One of my worst recurring nightmares is that when I walk into a room and flick on the light switch, no light goes on. If that happened in everyday life, the obvious explanation would be that the bulb has burned out and needs to be changed. But when it happens in a dream, in the archetypal language of the soul, there is a more profound meaning to the event, and a darkness that seems beyond any of our capabilities to dispel.
This darkness surrounds us, envelops everything we do, and discourages all attempts to find any ultimate meaning in life. This is a hard concept to understand until we realize that we are continually drawn down into the inescapable quandary of our own mortality, beings that are flickering like candles day by day until we are ultimately extinguished.

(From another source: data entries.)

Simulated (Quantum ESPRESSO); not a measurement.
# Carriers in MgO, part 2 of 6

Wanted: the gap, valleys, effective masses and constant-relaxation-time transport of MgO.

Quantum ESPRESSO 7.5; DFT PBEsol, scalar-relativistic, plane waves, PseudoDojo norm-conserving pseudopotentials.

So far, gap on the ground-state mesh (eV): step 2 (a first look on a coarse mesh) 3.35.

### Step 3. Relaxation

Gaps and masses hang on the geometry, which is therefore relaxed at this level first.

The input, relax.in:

Whoa, boy. Before I draw you, dear reader, down into my darkness, let me tell you about last Friday at the jail, where I facilitated an afternoon discussion group. I never know what will happen on such occasions, or what the prisoners will bring to the group when they emerge from the despondent pandemonium of their incarcerated existence. But I do know from past experience that they will bring some light with them, whether they are consciously aware that this is what they are doing, or not.
So I brought a couple of quotations to use as fire starters. One was a Sufi prayer:
O God, give me light in my heart and light on my tongue and light in my hearing and light in my sight and light in my feeling and light before me and light behind me. Give me, I pray thee, light on my right hand, and light on my left hand, light above me and light beneath me. O Lord, increase light within me, and give me light to illuminate me! These are the lights the Prophet asked for. To possess such light means to be contemplated by the Light of Lights.
The second was from a letter written by George Fox:
Friends, whatever ye are addicted to, the Tempter will come in that thing; and when he can trouble you, then he gets advantage over you, and then you are gone. Stand still in that which is pure, after ye see yourselves, and then mercy comes in.
In the first quotation the light is almost overpowering—and indeed surreal. It’s hard to believe that anyone could even exist in such an ambience, without a single vestige of shadow to flee to out of the direct light of the sun. Fox, on the other hand, starts with a world filled with shadows and temptations, gripping us so tightly we can hardly see our way out. What then, is the meaning of purity, enabling us to contemplate our condition and allow mercy to come in?
Well, Fox doesn’t mention “light” until further on in his letter, where he wrote, “Stand still in the Light [referred to earlier as ‘that which shows and discovers’] and submit to it, and the other will be hush’d and gone; and then content comes.”
The choice of these two quotations was a spontaneous one on my part. But the prisoners who came to the discussion group made the connection between them without prompting. The dream I mentioned at the beginning is a universal dream. Everyone has experienced it in one form or another and has awoken from it in a state of existential terror. Just imagine what it would be like for a man to awaken from such a dream and find himself in jail. His reaction would be more than just fear, and he would not likely feel that he could alter his situation just by changing a bulb—prisons are designed to incapacitate people, to make them feel they have no control over their lives or their destinies.
The Sufi prayer, at first sight suffused with illumination, could only have been written in a condition of absolute darkness. Like the Psalmist, the poet is crying out from the depths of despair with the only words that make any sense: “Give me light!” For such light he is prepared to give up all the ambiguous security and anonymity of the darkness. Such Light (with a capital L) illuminates him not from outside, but from within—bringing him to a new and dramatic awareness of a power that can and does dispel the darkness that makes us feel helpless and without any ultimate worth. Fox knows how addictive that darkness can be. So do the prisoners, especially those who have experienced drug and alcohol addiction and cannot imagine themselves without it weighing heavily on their lives day after day.
I suggested that we talk about moments in our lives when we had “glimmers” of hope in spite of everything else going wrong. Those glimmers of hope are what give each of us the inspiration and strength to carry on. For one prisoner it was the knowledge that he had a friend (another man who had joined us in the group) that he could share anything with and who was always there for him. Sometimes, in the street, this meant sharing drugs—not a helpful illustration until we began to realize that sharing the burden of addiction may also be an opening to relief, if not a cure, from it.
Each man began his story with a personal sense of worthlessness, of being irreconcilably “bad.” At first this seemed to be a form of resistance to the exercise. Yet in every case, relating the experience of darkness dispelled the darkness just enough to allow a glimmer of self‐revelation and insight to occur. I left them with a quote from William Penn who, after acknowledging that we often have difficulty discerning much light in our lives, wrote, “Live up to the light thou hast, and more will be given thee.”